The summer evening youth program serves young people from 8 to 24, seven days a week, providing a safe space for socializing and engaging in enriching activities. Besides sports, games and slime, it offers crafts, cooking and field trips. This summer the places they’ve gone include the movies, rock climbing, the Slime Museum (yes, that’s a thing) and Six Flags.
Our day camps, at Lincoln Square and further uptown at our Beacon program, have also offered a packed summer of activities. As a school-based program, the Beacon was part of the city’s Summer Rising initiative, which paired camp in the afternoon with academics in the morning. This year’s theme for Beacon campers was inventions: the young people studied historic innovations such as cellphones, radio, automobiles and braille, then shared their own creative products in an “Invention Convention.”
Lincoln Square operated as a traditional day camp. “We tried to make sure we were outdoors as much as possible,” said Director Tamika Gayle. The young people went on lots of field trips, including to the Brooklyn Botanical Garden and Bronx Zoo. They also had fun with traditional activities like Water Games and an end-of-camp carnival.
Last year our summer Performing Arts Conservatory went entirely online. This year the young performers were back—and excited to train and perform in person.
As always, the Conservatory combined professional lessons in drama, music, singing and dance with intensive work on a final project: an original performance of a show called “Asata in Technoland.” This year, in addition to learning and performing the whole show, the campers wrote it.

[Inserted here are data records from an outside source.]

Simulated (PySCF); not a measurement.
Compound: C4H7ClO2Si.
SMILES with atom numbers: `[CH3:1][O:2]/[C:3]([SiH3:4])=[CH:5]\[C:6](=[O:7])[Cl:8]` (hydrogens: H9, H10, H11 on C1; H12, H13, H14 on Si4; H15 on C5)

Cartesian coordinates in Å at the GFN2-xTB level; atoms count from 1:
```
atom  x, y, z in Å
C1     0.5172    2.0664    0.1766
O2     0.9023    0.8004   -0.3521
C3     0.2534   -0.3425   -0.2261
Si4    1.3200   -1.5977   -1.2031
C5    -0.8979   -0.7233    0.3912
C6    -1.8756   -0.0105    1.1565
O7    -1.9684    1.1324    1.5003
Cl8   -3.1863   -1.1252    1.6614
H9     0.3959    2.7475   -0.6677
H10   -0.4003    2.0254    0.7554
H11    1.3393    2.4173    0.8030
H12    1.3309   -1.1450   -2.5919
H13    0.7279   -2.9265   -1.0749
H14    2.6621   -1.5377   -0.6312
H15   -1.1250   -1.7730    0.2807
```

Avery Pierre-Collins had some reservations about a whole summer’s worth of theater camp but as Community Arts Manager Amanda Hopper says, once he got started, “we couldn’t get him to stop singing and dancing!”
“It was fun because you got to do things,” said Avery. “I got to learn how to train my body in different ways and to be more flexible, and to use my voice.”
They performed the show in mid-August before a rapturous audience of family and friends at the Riverside Church auditorium. Then they celebrated together—a fitting end to another summer of fun and learning.